So, once again as often seems to be the case, I start writing a blog and then something sparks a new one so this is a rejig of my original thoughts.
It’s been an intense week and this morning I have blown up. There’s been two days during the week prior to this that I was thoroughly on the edge and this morning I have taken a running jump over it. It always feels like you are getting one aspect of your life together and the rest of it is, to put it bluntly, an absolute shit show.
I’ll start from the beginning.
I started my new job this week and it’s already seemingly everything I was after in a new role or opportunity. It’s diverse, exciting, lots to learn, lots of prospects, the people are lovely and there is a lot of opportunity for autonomy and creative control. So, at this point you’re probably wondering how I could have been edgy, upset and finally explode this morning? I’ve got what I wanted. The start of a real career. The start of my success. I was getting told these really lovely things by my new director. I have a calming aura about me apparently and I have a lot of potential. I have never really been complimented by an employer in this way before and it was so nice to hear.
It was also overwhelming. The fear kicked in. What happens if all the faith my colleagues have in me is incorrect? The thing that really got to me was something a family member had said to me at the weekend. They attributed my success at interview to the fact I am on a (very low dose) of antidepressant for my anxiety. This then proceeded to ring in my ears after the praise because I feared the praise wasn’t warranted because it wasn’t me, it was the tablets.

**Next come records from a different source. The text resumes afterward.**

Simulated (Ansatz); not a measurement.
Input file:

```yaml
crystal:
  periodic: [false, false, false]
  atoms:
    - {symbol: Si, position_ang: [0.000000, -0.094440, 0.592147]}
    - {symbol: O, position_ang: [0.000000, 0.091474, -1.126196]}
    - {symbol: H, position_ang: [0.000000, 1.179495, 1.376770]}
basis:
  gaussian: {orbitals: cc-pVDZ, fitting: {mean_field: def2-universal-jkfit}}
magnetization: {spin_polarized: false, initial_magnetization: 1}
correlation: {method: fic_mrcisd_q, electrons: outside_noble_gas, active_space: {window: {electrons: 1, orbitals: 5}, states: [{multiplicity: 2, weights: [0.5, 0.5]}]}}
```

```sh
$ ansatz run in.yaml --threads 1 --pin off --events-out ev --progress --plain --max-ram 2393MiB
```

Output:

Thankfully a couple of things stopped me in this fear spiral. Talking to someone about it was the main one. Living on your own can sometimes make you realise how important it is to feel like you have people to talk to. As adorable as my cat is, she’s not much of a conversationalist. This person was able to highlight to me that they agree with the calming ‘aura’ that I have when I am at my best and it’s nothing to do with any tablets. I am right to be excited and it’s normal to be overwhelmed. Sometimes I forget that I am human.
The other thing that has helped was that I have started to read Vanessa Van Edwards book called Captivate. Vanessa is a behavioural investigator in her self-made research lab. She said in her book about how ‘fake it until you make it’ doesn’t work. People simply don’t like fakers and they can sense one a mile off. Confidence is contagious, and so is lack thereof. People are not easily fooled. This got me thinking about what my family member had said and how it wasn’t true. My small dose of antidepressant will not mask me or change who I am as a person. I am not defined by the tablets I take or by my low points, and what my family member said to me wasn’t true. I work hard. I research, I hone my applications, I prepare for interviews. Getting this job was important to me and I worked for it. I deserve it and I deserve it on my own merit.
So, I am feeling good about work, excited to grab the bull by the horns and get the career I have always wanted. So, where’s the shit show I mentioned? Why did I jump over the edge this morning? I just screamed at my best friend on the phone. We have been spending so much amazing time together and there have been moments I would never change for the world. But today I realised they don’t really know me, or they do but there was a certain aspect they chose to ignore. This is probably really unfair of me to say as I know I put too much expectation on them. This event scares me and makes me fear I am not doing well. I know I have come so far, the last few months, I know I have. I feel I have. And to carry on without the support of this person terrifies me. I get scared that I can’t do it without them. But I am strong. I know I am.
There’s good and bad in this week. I really hope that one day I will learn not to expect people to feel the same as I do. I just end up feeling stupid every time. Having said this, I won’t let the bad in this week stop the progress I have made and just use it as more motivation. I just hate the thought of doing it without my best friend. I hate the reality. But the pretending is always fun whilst it lasts, isn’t it?